Nov 2019 | Fraud Prevention | Fraud, Identity Verification
By Posted by Mike Ireland

Let’s take a simple sentence and think about it for a minute – “Most people are inherently good”.

Most people are not fraudsters.

This is important because it means we need to think more about not how we find and stop fraud but how can we make it so the majority of the population can access the services they are eligible for. But what does it actually mean? As an example, only a fraction of applications are fraudulent and this is depending on product/service, demographic and perception of detection. Let’s suggest this could be as low as 0.5% and as part of this process we could refer up to 20% of applications for fraud and 5-10% for electronic identification. If we also look at the recent phenomenon of push payment fraud, even though the loss numbers are large and numbers affected are sizeable, the actual percentage of losses compared to genuine transactions is miniscule.


Most fraud defences look to find the inconsistencies, patterns and linkages for an event but do not take into account the fact that most people are genuine. We look for the negative and reasons to decline instead of reasons to accept. Sometimes this can mean our hidden biases come into play from an investigative and referral management point of view. There is also a risk of certain name patterns, locations and nationalities coming under heightened scrutiny (and these decisions can influence subsequent activity such as machine learning or scorecards).


If there were no barriers or no recourse then obviously we would see organisations being targeted by fraudsters, but even so – “why do we not see more impersonation fraud?”. There is an opinion (and JMLSG guidance supports this view) that on its own, while electronic identity processes prove someone exists, they do not prove the person providing the credentials is the subject.


This is largely true as, when applying for services, there is little in the way of proving that the subject is the person at the end of the device, telephone or in branch. We trust that the anti-fraud mechanisms which look for the linkages, inconsistencies and other indications highlight the possibility that the presenter of the information is suspicious in some way. But above all else we rely on the fact that “most people are good”.

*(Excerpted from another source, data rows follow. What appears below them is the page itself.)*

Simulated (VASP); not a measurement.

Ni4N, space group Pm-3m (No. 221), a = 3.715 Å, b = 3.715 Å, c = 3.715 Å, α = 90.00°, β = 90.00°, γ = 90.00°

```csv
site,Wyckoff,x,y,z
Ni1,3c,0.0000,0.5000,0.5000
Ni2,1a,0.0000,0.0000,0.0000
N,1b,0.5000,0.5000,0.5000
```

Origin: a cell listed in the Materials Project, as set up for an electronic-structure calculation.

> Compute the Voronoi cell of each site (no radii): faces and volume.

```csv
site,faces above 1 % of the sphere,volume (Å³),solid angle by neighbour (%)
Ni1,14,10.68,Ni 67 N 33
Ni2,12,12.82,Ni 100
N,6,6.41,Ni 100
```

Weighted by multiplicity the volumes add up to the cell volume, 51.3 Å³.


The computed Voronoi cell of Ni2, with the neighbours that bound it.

It’s important to understand that impersonation is not necessarily technically difficult and only a few years back an imposter did not need to know the full first name and full date of birth in order to pass a credit check. Some might see that as surprising but it’s simply because credit bureaus are designed to cope with legitimate typos, incorrect/approximate dates of birth, alternative spellings, double barrelled names and so on and because these fuzzy processes were too tight, many genuine applicants would fail the process.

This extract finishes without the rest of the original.